Virginian

Up men to your posts! Don't forget today that you are from old Virginia. -- George Pickett

Wednesday, August 31, 2005

Hitchens on Jefferson

I like Christopher Hitchens. I don't remember where I first ran into him, but at my house my wife gets Vanity Fair and I get the Atlantic, and he writes for both every month. He is often iconclastic and outrageous, but he writes with great clarity and skill. He cites Orwell as his inspiration.

Recently he wrote a book in the Eminent Lives Series (an attempt by HarperCollins to sell small biographies/sketches of famous Americans, and to "stunt cast" the writers) on Thomas Jefferson. Hitchens, a British born American citizen with a good eye for history, was a bold choice for Jefferson.

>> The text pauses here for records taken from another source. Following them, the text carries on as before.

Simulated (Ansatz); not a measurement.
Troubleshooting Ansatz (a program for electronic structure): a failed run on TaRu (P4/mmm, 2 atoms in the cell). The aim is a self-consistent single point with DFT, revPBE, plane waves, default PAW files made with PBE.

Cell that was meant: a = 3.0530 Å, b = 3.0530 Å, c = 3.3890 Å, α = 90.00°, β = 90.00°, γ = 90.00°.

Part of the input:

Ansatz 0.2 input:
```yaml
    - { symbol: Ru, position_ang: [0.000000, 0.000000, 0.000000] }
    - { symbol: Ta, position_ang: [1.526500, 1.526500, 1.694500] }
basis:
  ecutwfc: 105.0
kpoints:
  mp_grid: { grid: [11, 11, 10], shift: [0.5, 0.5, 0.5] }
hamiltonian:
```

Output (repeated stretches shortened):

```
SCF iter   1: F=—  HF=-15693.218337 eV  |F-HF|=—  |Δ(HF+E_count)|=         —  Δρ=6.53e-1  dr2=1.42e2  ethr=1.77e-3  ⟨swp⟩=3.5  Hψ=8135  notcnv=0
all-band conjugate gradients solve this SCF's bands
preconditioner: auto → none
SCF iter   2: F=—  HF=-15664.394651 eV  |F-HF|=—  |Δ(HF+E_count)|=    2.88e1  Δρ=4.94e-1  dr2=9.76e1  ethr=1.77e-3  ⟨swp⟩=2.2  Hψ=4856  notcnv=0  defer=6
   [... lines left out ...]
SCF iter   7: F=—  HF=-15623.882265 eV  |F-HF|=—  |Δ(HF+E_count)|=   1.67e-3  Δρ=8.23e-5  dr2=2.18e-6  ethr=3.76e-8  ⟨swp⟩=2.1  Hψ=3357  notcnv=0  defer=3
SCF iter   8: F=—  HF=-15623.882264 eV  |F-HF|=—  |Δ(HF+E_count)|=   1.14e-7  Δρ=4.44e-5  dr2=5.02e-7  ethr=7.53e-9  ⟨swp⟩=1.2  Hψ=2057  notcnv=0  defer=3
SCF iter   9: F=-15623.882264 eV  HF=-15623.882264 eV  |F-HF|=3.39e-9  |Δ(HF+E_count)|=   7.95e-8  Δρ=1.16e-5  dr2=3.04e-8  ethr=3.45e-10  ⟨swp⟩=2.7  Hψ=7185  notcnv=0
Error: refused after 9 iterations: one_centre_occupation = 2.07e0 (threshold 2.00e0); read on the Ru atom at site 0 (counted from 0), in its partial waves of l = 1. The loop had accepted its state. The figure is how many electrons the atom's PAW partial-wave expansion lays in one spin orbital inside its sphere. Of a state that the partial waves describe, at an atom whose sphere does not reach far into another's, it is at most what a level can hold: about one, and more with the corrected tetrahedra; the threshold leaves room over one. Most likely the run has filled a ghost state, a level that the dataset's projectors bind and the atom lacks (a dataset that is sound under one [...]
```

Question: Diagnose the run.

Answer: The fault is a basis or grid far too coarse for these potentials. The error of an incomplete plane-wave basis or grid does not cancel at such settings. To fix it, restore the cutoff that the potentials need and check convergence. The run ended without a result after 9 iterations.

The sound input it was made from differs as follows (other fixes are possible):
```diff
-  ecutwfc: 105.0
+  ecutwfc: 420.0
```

A less than 200 page book must, by necessity, be selective in its subject matter. Hitchens goes with nine chapters on Jefferson, and picks a few topics to hammer, after the obligatory biographical facts. His favorite Jeffersonian topics are slavery, Jefferson's enthusiasm for the French, the war with the Barbary Pirates, and the Louisiana Purchase.

Hitchens manages to turn more than a few phrases that are worthy of Orwell; for example, on the Declaration of Independence, he says: "There is no other example in history, apart from the King James Version of the Bible, in which great words and concepts have been fused into poetic prose by the banal processes of a committee." Refering to Jefferon's cutting and pasting the holy book with a razor blade to compose the Jefferson Bible, "throwing away the superfluous, ridiculous, and devotional parts, " he notes parenthetically that "This is an exercise that I have long wanted to repeat in the case of the multi-volume hagiography of Jefferson himself, penned so laboriously by Dumas Malone."

Hitchens is particlarly good when he analyzes the unconstitutional audacity of the Louisiana Purchase, and in telling the tale of the Barbary Pirates. (Obviously this is why the New York Times hired him to review some books on that topic). He could probably be accused of being a bit too topical on with respect to the campaign against the Muslim pirates, pointing out reverse Abu Ghraib prisons in which American captives were tortured (really tortured), and the rationale of the Ambassador of Tripoli, who, when asked by Jefferson and Jay to for the authority under which he demanded "tribute" (protection) payments, said "it was written in their Koran, that all nations who have not answered their authority were sinners, that it was their right and duty to make war upon them wherever they could be found, and to make slaves of all they could take as prisoners."

Jefferson is too big to cover in one book unless you are Dumas Malone, whose "book" is six volumes. The only Jefferson biographies I have read are those of Fawn Browdie, who mainly cared about Sally, and Willard Sterne Randall, who went on at great length about Jefferson's law practice but gave short shrift to his presidency. Hitchens' book is a nice piece of work, on a par with "American Sphinx." It is a good, brief read that will get you thinking.